STALIN WOULD have had little cause to minimise Soviet casualties during the 1945 Potsdam conference, at which the victors' rival claims against Germany for reparations were being examined. These true figures show the irresponsible manner in which modern governments play politics with fictitious statistics.

The Germans have always been happy to claim that they slaugh -- whether Jews or Russians. A typical article published by the Axel Springer newspaper Welt am Sonntag on March 24, 1991, during the unlamented era of President von Weizsäcker, reported that the Soviet Union had earlier assessed their total World War II losses at
20.6 million, "including seven million civilians." In 1990, said the newspaper, this figure had risen to 28 million. On March 23, 1991 Defence Minister Dimitri Yasov claimed in an interview with Pravda,that reliable organ of the Soviet Communist Party, that from 1941 to 1945 the Soviet Union had lost 8,668,400 military personnel alone, of which 56.7 percent had been killed during the German advance in 1941 and 1942 (he did not mention how many of the total had died during the Soviet offensives against Finland and Poland, 1939-40).  

FROM THE record of a Private Talk between the Prime Minister (Mr Winston Churchill) and Marshal Joseph Stalin at a dinner held on July 18, 1945, at Potsdam, Germany:

Stalin". . . Marshal Stalin mentioned that Russian losses during the War had amounted to five million killed and missing. The Germans had mobilised 18 million men apart from industry, and the Russians 12 million."




Source: Record taken by Major Birse, the British interpreter, in Public Record Office file PREM.3/430/8, at page 11; quoted by David Irving in vol. iii of his monumental biography, Churchill's War.

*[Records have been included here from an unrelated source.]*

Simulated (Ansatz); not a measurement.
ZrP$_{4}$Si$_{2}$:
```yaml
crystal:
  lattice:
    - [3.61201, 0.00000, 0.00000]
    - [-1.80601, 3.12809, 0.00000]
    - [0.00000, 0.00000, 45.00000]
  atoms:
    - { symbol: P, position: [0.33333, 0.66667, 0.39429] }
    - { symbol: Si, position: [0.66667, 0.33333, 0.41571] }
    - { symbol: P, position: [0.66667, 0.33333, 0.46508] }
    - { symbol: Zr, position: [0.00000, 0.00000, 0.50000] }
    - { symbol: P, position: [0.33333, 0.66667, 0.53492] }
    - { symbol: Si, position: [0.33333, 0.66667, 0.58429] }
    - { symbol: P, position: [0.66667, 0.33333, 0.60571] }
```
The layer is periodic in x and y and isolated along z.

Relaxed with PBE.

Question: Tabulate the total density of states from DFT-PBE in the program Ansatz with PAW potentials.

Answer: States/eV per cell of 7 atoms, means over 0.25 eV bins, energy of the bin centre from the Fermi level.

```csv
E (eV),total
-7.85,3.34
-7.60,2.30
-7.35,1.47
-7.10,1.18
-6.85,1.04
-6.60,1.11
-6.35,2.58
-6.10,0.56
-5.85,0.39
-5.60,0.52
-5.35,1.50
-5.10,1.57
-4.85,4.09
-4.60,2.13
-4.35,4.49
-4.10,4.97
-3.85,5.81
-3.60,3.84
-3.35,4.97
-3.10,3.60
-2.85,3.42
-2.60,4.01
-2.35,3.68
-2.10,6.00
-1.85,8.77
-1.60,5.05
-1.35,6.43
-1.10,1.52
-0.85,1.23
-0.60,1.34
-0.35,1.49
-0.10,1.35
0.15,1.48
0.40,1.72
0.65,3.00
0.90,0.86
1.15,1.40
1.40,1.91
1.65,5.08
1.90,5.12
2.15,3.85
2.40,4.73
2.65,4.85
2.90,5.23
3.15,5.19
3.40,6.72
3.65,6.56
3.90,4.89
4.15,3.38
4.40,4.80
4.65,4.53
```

Birse also recorded their talk of July 17, 1945, after the Plenary Session (on which occasion Stalin privately informed the Prime Minister of the surrender offer which the Japanese had made via their ambassador in Moscow); Birse noted afterwards about that occasion: "The attached notes of the Prime Minister's private talk with Generalissimo Stalin had to be written from memory, as I was unable to make notes during the talk. They may therefore be incomplete, but I think they contain the gist of what was said" (PRO file PREM.3/430/7).